The first story is about a mother and her son. The son proposes to his girlfriend and while his mother is on a visit he confides in his mother that he does not know if Jamie, his fiancee, is for him. His mother tells him the Jamie fits him so well; however their conversation was overheard by Jamie’s sister and was misinterpreted. In the end a war began with Teresa and her son. It is a war that has turned Teresa’s son and Jamie against her. Another story that is found a little later on in the book is one of acceptance and realizing that someone has always been there.

This story is about Gary, he is a homosexual man who had always had a more of an affectionate and tender with his mother. The problem though started when Gary ‘came out of the closet’ to his parents. It became painfully aware to Gary that his mother did not approve and his mother said his father did not approve either. Though that could have been the end of the story, it was not. Gary’s father reached out and suggested that all of them go out to dinner. Just with one simple action, Gary’s father turned the tables and made Gary look back on his childhood. Gary then realized that his father had been there whenever he had needed him.

All’s it took was Gary’s father to do is one simple act of acceptance. One of the next section is entitled ‘Gotta Go’ and this really uses a great example on how when our children are learning to walk, they take the first step away from us, but immediately they are unsure and when they turn to throw themselves back at us we watch them fall. This really concentrates on adult children in their early twenties, which as parents we want to be there for them, but we also realize that they are making a life for themselves and that requires them to learn some difficult lessons that will most likely hurt them in some way.

There are many more stories that hold many more lessons for both the parents and their adult children in the book. Most are one that we think are common sense, but in the time that these even occur we forget to put ourselves in their shoes. We forget to think of how this must be for them. The one particular aspect that I am grateful to Jane Isay for is defining with all of her examples. There are many types of relationships between parents and their children. Some relationships seem negative and that they are not going to get better, but when both put forth the effort then we can grow together.

Our relationships are not going to be the same as they were when we were actual children. The only thing we can do is put forth the effort as collaboration to redefine our relationship. Personal Reaction The purpose of reading this book was not really to see how I would feel in the situation, but more to see how my mum feels now that she does not have her children in the nest. I was the last to fly the coop and I know that realistically I am not the average child that only talks to their mother maybe once or twice a week.

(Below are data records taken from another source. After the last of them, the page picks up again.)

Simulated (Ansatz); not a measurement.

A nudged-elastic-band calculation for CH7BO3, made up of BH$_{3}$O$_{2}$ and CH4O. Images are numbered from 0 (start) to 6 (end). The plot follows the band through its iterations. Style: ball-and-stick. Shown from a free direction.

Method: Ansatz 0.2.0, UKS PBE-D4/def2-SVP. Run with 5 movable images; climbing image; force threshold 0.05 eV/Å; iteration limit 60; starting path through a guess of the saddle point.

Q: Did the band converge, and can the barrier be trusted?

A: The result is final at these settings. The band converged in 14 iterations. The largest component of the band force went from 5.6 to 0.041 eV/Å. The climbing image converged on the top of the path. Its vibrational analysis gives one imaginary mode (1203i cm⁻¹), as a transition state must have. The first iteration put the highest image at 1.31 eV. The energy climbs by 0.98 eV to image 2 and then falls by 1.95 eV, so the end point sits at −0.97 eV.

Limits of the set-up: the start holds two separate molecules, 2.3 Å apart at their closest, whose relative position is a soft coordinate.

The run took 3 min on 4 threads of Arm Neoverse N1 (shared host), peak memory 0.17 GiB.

I talk to my mum daily and I doubt that I could go more than a few days without talking to her. Especially after completing this book I understand on how things can be difficult for her. During the next ten years of my life I am supposedly going to test my parents’ limits according to this book, but I am pretty sure I already have done that. The book says that I am going to teach my mom to let go, however I am pretty sure no one in the world could get that lesson through my mother’s skull.

My mom has always been extremely involved in almost every aspect of my life, so the fact that the books says that through my actions I will be teaching my mother to let go, that is a difficult concept for me to grasp personally. I know that I was a major pain growing up and that I tested my parents sanities, mainly my moms, but in the past twenty years of my life I haven’t been able to push her away, so how will the next ten years make a difference? Most self help books I glanced at were all the same when it came to straight forward, this is what you need to do.

They were really dull, and after finding this I really enjoyed how the book was set up into just a lengthy ‘story time. ’ By choosing not to just talk at the reader and choosing the stories it made the book more acceptable to more people in my opinion. It is showing that other people are going through those exact moments that you and your parents are going through. It is not sugar coating it either; these are really events and experiences that have impacted peoples’ lives. We are learning through their stories. There are numerous stories for us to pick our ways through to see which one relates to us and our own situation the most.

The first story is actually very similar to something that has happened n my own life. It took me back to when my mother and my sister-in-law were feuding. Teresa the woman who told this story actually is the same as my mother and her words were twisted into something ugly. Unfortunately a similar situation hit my life back freshman year of college; it was definitely something I could have gone my whole life without having to hear and be a part of. The first story really took me off guard to how close it would hit home for me personally.

There is this one particular quote that really just irks me, “They don’t want it. They don’t hear it. They resent it. Don’t give it. ” To me that is extremely harsh. That is not true with most of the people I know. At the end of the day I look toward my mother for advice or in general just to have someone put their input in on how I dealt with things. From time to time people do not want advice but that’s not really how it works when all the time with our parents. The main thing that I learned though through reading this book is that just like any other relationship communication is the key.

Since I actually bought this book, I intend to give it to my mother because I know when it comes to my other siblings she sometimes feels like others just have it figured out and she is left to figure out what to do next all by herself. I think it would be an excellent thing for her to know that other people are going and have gone through what she is going through. Hopefully she will be able to gather some insight to see that by letting go of us, her four children, she is not losing us, but more as if she is gaining a new chapter in our relationships that is completely open to any possibility.